Rimini Street assists Atento to save 60% on SAP maintenance costs

Rimini Street Latin AmericaRimini Street today said it’s assisting Atento in saving 60 percent on its annual SAP maintenance costs by switching from SAP to Rimini Street support two years ago.

In addition to the savings realized, Atento can run its global SAP ECC 6.0 system for a minimum of 15 years with full support and no required upgrades.

Atento, one of providers of customer relationship services and solutions in Latin America, is among the top three companies of this sector in the world, with operational presence in 15 countries.

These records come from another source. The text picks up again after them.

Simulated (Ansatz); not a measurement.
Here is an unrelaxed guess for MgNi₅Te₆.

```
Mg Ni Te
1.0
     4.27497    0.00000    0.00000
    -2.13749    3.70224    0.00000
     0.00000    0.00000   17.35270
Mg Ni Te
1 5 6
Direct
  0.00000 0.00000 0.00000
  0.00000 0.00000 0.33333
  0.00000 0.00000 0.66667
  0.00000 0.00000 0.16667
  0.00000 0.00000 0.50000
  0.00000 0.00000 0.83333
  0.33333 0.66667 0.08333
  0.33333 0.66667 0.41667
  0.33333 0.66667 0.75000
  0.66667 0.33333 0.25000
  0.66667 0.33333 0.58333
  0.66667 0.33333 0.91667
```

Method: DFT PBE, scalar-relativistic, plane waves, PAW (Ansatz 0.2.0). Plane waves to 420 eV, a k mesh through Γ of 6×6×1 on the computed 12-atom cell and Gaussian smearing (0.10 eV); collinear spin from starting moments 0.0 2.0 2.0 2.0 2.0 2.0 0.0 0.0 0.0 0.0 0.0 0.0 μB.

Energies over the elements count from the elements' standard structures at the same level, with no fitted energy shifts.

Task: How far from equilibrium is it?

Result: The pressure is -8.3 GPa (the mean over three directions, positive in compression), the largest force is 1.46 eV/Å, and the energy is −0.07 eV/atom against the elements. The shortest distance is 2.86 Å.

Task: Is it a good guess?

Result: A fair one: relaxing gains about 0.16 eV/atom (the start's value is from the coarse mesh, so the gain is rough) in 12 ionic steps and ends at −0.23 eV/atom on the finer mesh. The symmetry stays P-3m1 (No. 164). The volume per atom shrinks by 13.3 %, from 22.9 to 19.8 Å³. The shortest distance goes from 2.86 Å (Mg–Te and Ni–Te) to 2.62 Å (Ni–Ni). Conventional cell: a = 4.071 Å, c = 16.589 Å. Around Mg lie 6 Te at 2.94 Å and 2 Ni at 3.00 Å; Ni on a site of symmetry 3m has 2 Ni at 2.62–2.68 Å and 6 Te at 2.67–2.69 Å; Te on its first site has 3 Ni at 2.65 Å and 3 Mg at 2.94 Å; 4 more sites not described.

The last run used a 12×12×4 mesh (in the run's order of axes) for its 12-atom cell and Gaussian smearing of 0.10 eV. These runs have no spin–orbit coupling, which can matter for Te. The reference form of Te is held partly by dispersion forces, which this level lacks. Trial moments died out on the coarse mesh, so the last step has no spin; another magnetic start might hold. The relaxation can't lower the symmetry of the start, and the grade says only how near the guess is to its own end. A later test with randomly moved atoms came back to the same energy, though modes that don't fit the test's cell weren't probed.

Atento relies on its stable SAP applications, a critical component of its business operations across 15 countries. But Atento could not find a current benefit from undertaking an expensive re-platforming exercise required for a migration to S/4HANA – primarily due to a lack of ROI needed to present a solid business case for the change.

Atento determined that their customized SAP applications provided more business leverage and capability than the immature S/4HANA platform.

Atento selected Rimini Street in order to maximize their SAP investment while providing added value and more responsive support.

“We have a very high maintenance cost compared to the return we receive for such a considerable annual investment,” said Rogerio Ribeiro, CIO at Atento for Latin America, Europe and Central America.

“By switching to Rimini Street for support, we immediately reduced our annual support fees by 50 percent,” Rogerio Ribeiro said.

Atento went through a consolidation of its ERP instances and the company has a common platform for its sites in 15 countries. Rimini Street provides Atento with support for Brazil tax, legal and regulatory updates throughout the year.

“Atento was in a similar position to many SAP licensees across Latin America, and around the world, who want to leverage their current, robust SAP release for many years to come and are finding no current ROI or business case to spend the substantial funds and labor required to migrate to S/4HANA,” said Edenize Maron, general manager, Latin America, Rimini Street.

According to a global survey conducted by Rimini Street, 89 percent of the total respondents plan to continue to run their current SAP ERP releases, and 65 percent of survey respondents have no plans to, or are currently not committed to, migrating to S/4HANA.